Thanks to all of our amazing backers, WE'RE STRETCHING OUR GOAL! Every dollar over goal helps us expand our educational programming, add more images to the exhibit, and inspire creativity through historical inquiry. There are still some amazing rewards available so don't miss out. From DVDs to books to framed prints, now's your last chance to make a pledge and join the Jini Journey.
Imagine 24 stunning, large format photographs, a series of surprising fashion folio shots, and one supreme dream of 1960s-70s rock band original photos. "With a Loving Eye: The Photographs of Jini Dellaccio" is a visual delight that will open at the Harbor History Museum in Gig Harbor, Washington, then travel to museums and cultural centers across the country. It's an expanded traveling edition of a much loved 2012 exhibit of the same name, but this time with a number of never-before-published pictures presented to surprise and delight.
Couple that with Dellaccio's striking fashion folio shots once used to introduce new talent to the modeling world, and you have an extraordinary exhibit that speaks to the creative spirit in all of us.
As a true community funded museum—with no sustained source of city, county, state, or federal funding—we practically walk on fire for every dollar we receive. Just as Dellaccio connects us with the intensity of a true Fijian Firewalker, we connect you with an extraordinary collection of striking images, both tender and tough.
Your support in reaching our goal will literally make it possible for this exhibit to be made available throughout the country. It may seem simple to travel an exhibit, but there's a whole lot that goes into it behind the scenes. For example, we have to...
1. Research, digitize, and present new and often unknown Dellaccio images
2. Produce exhibition graphics
3. Construct shipping crates
4. Create program prototypes and produce them--think school visit materials, film screenings, and a special "Project Mid-Way" museum-school project for budding fashion designers and photographers
It's a lot of work to make an exhibit package that is seamless and serves a wide audience. But we can do it with your help! Some of these elements can even be sponsored activities for those who want to jump in at the sponsor level. Sponsors receive recognition for programs, events, and even exhibit elements such as our shipping crates!
The generous donation of “With a Loving Eye” has inspired a new service here at the Harbor History Museum called Traveling X—the crossroad of history and culture, time and place. It’s a traveling exhibit service that will make unique exhibits with roots in our region and branches of national significance available across the country. "With a Loving Eye" exemplifies this approach, since Jini and her husband lived in Gig Harbor for nearly 30 years, and hundreds of her most-viewed photos were shot in or on the grounds of her Gig Harbor home.
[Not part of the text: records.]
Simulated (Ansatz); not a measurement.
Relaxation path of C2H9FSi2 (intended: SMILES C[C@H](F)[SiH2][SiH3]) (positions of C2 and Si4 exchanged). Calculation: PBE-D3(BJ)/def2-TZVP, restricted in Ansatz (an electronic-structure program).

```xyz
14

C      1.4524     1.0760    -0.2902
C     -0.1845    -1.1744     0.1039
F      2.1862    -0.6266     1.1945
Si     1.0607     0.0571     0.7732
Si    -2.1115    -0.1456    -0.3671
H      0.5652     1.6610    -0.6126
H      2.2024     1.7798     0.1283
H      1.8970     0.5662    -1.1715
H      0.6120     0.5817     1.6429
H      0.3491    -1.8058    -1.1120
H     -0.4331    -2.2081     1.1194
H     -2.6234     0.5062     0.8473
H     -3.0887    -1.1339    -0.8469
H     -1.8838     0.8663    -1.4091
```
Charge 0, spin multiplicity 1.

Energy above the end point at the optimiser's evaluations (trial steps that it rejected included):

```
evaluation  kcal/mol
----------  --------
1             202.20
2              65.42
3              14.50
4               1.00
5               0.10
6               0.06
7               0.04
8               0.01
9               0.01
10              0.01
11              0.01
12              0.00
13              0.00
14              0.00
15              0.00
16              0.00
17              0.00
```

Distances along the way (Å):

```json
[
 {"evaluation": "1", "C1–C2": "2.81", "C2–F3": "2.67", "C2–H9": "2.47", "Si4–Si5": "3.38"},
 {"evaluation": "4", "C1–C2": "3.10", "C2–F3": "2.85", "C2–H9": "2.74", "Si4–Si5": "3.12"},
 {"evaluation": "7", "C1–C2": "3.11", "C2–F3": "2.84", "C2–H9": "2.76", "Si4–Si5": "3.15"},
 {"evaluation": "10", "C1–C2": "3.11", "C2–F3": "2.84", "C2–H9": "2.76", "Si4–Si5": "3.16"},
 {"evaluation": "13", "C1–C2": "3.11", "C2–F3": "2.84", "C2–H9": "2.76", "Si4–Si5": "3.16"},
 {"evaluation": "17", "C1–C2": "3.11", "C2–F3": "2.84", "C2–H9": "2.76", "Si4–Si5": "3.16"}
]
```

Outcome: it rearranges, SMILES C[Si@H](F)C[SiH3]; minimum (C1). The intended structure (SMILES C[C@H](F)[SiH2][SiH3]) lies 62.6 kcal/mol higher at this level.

The Harbor History Museum may be small, but we're mighty. We have the team assembled with the experience, creativity, and knowledge to organize, prototype, and inspire, but we need your help to cover the real costs of production and programming. Programs like the experimental museum-school fashion design/shoot for high school students called “Project Mid-Way” will challenge teams of high school students to use Dellaccio’s fashion photography to inspire Mid-Century fashion design, put on a fashion show, do photo shoots, and finally submit photographs of their designs for inclusion in a Jini-inspired student photography show.
"The eclectic aesthetic of photographer Jini Dellaccio reflects not only the world she encountered, but provides insight into the artist herself...Dellaccio's portraits reliably reveal the dignity and compelling character of her subjects." — "With a Loving Eye" exhibit text
"She just blended in and became one of us." —S Mowry about a family portrait session.
With no children of her own, Jini connected with all those she came in contact with. Her work, compassion, humor, and innovation reflected the range of photographs she took. She loved producing large images and had a hole cut in the ceiling of her darkroom to accommodate the pre-digital enlarger of the time. And yet, her photos only tell part of the story.
Jini was, and still is, an inspiration to many. Her distinctive photographs documented the Pacific Northwest music scene of the 1960s and 70s, featuring many young artists went on to the national and international scene. The Sonics, The Wailers, Merrilee Rush and the Turnabouts, The Daily Flash, Neil Young, Luther Rabb, and The Who were among many captured by Jini's lens.
More recently, director Karen Whitehead created "Her Aim is True," an insightful documentary about Jini's life and work that many of you may have helped support. This traveling exhibit is the next iteration of sharing the Jini love. Coupled with the film—hosting venues will be encouraged to present the film as part of their public programming—the exhibit experience becomes truly transformative.
Plus, Jini was cool. She was a living example of reinvention, of vivid thinking, and her work and life continue to be an inspiration. She was a friend, a fan, a lover, and a legend.
Her photos launched careers. Her loving eye saw it all.
Risks and challenges
Launching a quality traveling exhibit and expanding it with new content and programs has its challenges, many of which are financial, but it also takes vision and skill. Museum Director Stephanie Lile has more than two decades of experience developing permanent and traveling exhibitions. She has worked for some of the nation's leading museums such as the National Museum of American History and the Getty. She and the dedicated staff at the Harbor History Museum are aware of the pitfalls that can be inherent to a traveling exhibit; What if no one books the exhibit? What if it is damaged? How do we ship it from place to place?
Being ready to address these issues is what we prepare for. That's why this campaign invites our supporters to be part of the team. Promote the exhibit to your favorite museum, library or convention center. Share this campaign with your friends, family, and fans so that we go over goal and can offer scholarships to venues in need. We may not know where this exhibit will go, but we know what we need to do to get it there.
It's the big things, like research, program development, exhibit production, and crating that pose the greatest hurdles to a traveling exhibit's success. This project is designed to tackle those costs so that we can make these striking portraits of humanity available to all.